January 7, 2021
I find it fascinating how Diamond Guidance (DG) reveals ‘information’. Prior to a couple weeks ago, I was getting bored with the limited scope of my inquiry because I was continually orbiting around my ego structure, examining the same material over and over and over. When I finally let go and allowed DG to expand its scope and journey into new realms, I felt like I was hallucinating or imagining or god knows what--at least at first. As the experience stabilizes and as my soul’s ability to explore develops, things are making more sense.
At first, it feels like almost a supernova explosion of new information, new realms, new encounters. My poor rational mind got overwhelmed. But the truth is the impetus behind DG, not fantasy. So, journeying becomes following the thread of the truth and holding lightly what is revealed. Some of my experiences, no doubt, are fallacious but there is nonetheless a grain of truth in them that needs to be explored.
Today, I started meditation with a sense of being supported at the root by my soul’s other half whom I refer to as Griffin. Gradually, I perceived a shining light that I first took to be the DG vehicle but, as it resolved in my awareness, I saw that it was very much like a scepter in appearance. I felt like I was seated upon a thrown (the base of which was the support of my other half) and the scepter descended gradually downward until it lay in my ‘hands.’ The feeling I had was one of reverence combined with responsibility. I vaguely remember one of AH Almaas’ teachings about the soul becoming True Nature’s Vice Regent, meaning the soul acts on earth as a caretaker and representative for the throne occupied by True Nature. So, I didn’t feel like I was royalty and there was no sense of pride; it was more a sense of taking responsibility.
I became aware of the presence of Being in a mysterious form that is indescribable and I bowed my head, offering my allegiance above all else to ‘It’. I felt then the presence of other caretakers or Vice Regents. One put a hand over mine own, a gesture of welcome and acknowledgement. Gradually, blackness took over my awareness. It was shimmering and rich and mysterious. It became more and more absolute until everything was mysterious blackness.

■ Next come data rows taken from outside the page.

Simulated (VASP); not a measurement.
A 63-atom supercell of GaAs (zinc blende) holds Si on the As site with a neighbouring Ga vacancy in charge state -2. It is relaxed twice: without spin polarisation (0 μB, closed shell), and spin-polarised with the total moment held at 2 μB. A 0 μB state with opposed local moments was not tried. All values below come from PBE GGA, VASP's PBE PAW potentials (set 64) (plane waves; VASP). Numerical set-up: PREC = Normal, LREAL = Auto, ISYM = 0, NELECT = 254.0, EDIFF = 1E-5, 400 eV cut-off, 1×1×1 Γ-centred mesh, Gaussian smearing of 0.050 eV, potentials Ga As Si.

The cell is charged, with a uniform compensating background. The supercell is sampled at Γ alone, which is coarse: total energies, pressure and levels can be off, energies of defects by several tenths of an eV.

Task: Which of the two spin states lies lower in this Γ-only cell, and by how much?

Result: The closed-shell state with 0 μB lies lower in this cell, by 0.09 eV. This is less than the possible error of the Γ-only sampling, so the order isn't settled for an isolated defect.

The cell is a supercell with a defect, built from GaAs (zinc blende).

Then I felt twin points on the right and left sides of my sternum just under my rib cage. These points are points of contraction that I have been aware of a lot during Inquiry and meditation. They seem to be a repository of ego experience and impressions. As I focused on them, the impressions and images contained within them began to stream out, presenting themselves for my inspection. They were all of the times in my life I fell short, stumbled, erred, did wrong to others and to myself. I get the sense I am holding onto them for some reason. I think they represent a collective belief that I am unworthy of Being and I hold onto these impressions, believing I’m too flawed, too damaged to be a representative of Being on earth.
I’m not saying they are gone but I did experience them and see them in a clearer light than I have before. We’ll see where this goes!